The landscape of massive black-hole spectroscopy with LISA and Einstein Telescope

TL;DR

This paper assesses the potential of LISA and Einstein Telescope to perform black-hole spectroscopy on massive binary black hole mergers, highlighting the expected measurement precision and the influence of different seed models on detectability.

Contribution

It provides a comprehensive simulation-based analysis of black-hole spectroscopy prospects with future gravitational wave detectors across various black hole seed scenarios.

Findings

LISA can measure dominant QNM frequencies within 0.1% uncertainty for heavy seed scenarios.

At least 3 QNM parameters can be estimated within 1% error during LISA's mission.

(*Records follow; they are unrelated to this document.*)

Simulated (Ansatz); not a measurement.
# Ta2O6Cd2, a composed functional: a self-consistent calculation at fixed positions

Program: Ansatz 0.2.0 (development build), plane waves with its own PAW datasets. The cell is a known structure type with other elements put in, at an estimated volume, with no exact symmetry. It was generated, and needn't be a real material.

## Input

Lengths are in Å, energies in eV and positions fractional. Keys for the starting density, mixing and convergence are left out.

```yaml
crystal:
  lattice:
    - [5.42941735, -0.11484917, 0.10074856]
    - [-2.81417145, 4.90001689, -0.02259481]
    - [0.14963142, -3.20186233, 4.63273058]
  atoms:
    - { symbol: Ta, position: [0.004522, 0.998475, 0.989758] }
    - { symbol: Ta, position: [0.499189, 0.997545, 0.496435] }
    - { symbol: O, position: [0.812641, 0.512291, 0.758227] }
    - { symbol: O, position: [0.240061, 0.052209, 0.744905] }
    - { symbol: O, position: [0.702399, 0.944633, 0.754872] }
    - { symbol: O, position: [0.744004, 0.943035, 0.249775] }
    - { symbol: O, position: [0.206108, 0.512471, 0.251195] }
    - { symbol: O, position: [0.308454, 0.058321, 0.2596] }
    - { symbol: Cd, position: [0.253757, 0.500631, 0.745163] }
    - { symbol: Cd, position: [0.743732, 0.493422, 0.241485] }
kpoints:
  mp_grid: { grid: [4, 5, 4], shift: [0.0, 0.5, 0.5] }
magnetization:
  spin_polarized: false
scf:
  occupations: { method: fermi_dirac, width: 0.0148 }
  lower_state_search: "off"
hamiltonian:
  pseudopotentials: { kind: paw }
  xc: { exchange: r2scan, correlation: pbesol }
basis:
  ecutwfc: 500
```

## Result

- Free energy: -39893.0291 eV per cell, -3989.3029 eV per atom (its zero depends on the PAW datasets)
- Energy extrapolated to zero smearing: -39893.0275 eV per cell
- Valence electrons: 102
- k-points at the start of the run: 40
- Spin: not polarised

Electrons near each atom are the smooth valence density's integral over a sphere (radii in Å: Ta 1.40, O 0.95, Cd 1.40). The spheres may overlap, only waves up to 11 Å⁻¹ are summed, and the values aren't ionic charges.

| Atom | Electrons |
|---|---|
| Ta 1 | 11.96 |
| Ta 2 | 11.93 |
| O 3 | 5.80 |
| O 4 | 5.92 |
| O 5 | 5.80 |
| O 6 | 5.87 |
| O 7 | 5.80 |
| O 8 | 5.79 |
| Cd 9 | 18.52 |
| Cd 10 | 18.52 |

Einstein Telescope can measure 3 QNM parameters with ~10% error in a few to ten events per year for light seed scenarios.

Abstract

Measuring the quasi-normal mode~(QNM) spectrum emitted by a perturbed black-hole~(BH) --~also known as BH spectroscopy~-- provides an excellent opportunity to test the predictions of general relativity in the strong-gravity regime. We investigate the prospects and precision of BH spectroscopy in massive binary black hole ringdowns, one of the primary science objectives of the future Laser Interferometric Space Antenna~(LISA) mission. We simulate various massive binary BH population models, featuring competing prescriptions for the Delays between galaxy and BH mergers, for the impact of supernova feedback on massive BH growth, and for the initial population of high redshift BH seeds (light versus heavy seeds). For each of these scenarios, we compute the average number of expected events for precision BH spectroscopy using a Fisher-matrix analysis. We find that, for any heavy seed scenario, LISA will measure the dominant mode frequency within ${\cal O}(0.1) \%$ relative uncertainty and will estimate at least 3 independent QNM parameters within $1 \%$ error. The most optimistic heavy seed scenarios produce $\mathcal{O}(100)$ events with $1 \%$ measurability for 3 or more QNM quantities during LISA's operational time. On the other hand, light seed scenarios produce lighter merger remnants, which ring at frequencies higher than LISA's sensitivity. Interestingly, the light seed models give rise to a fraction of mergers in the band of Einstein Telescope, allowing for the measurement of 3 QNM parameters with $\sim 10 \%$ relative errors in approximately a few to ten events/yr. More precise BH spectroscopy in the light seed scenarios would require instruments operating in the deciHertz band.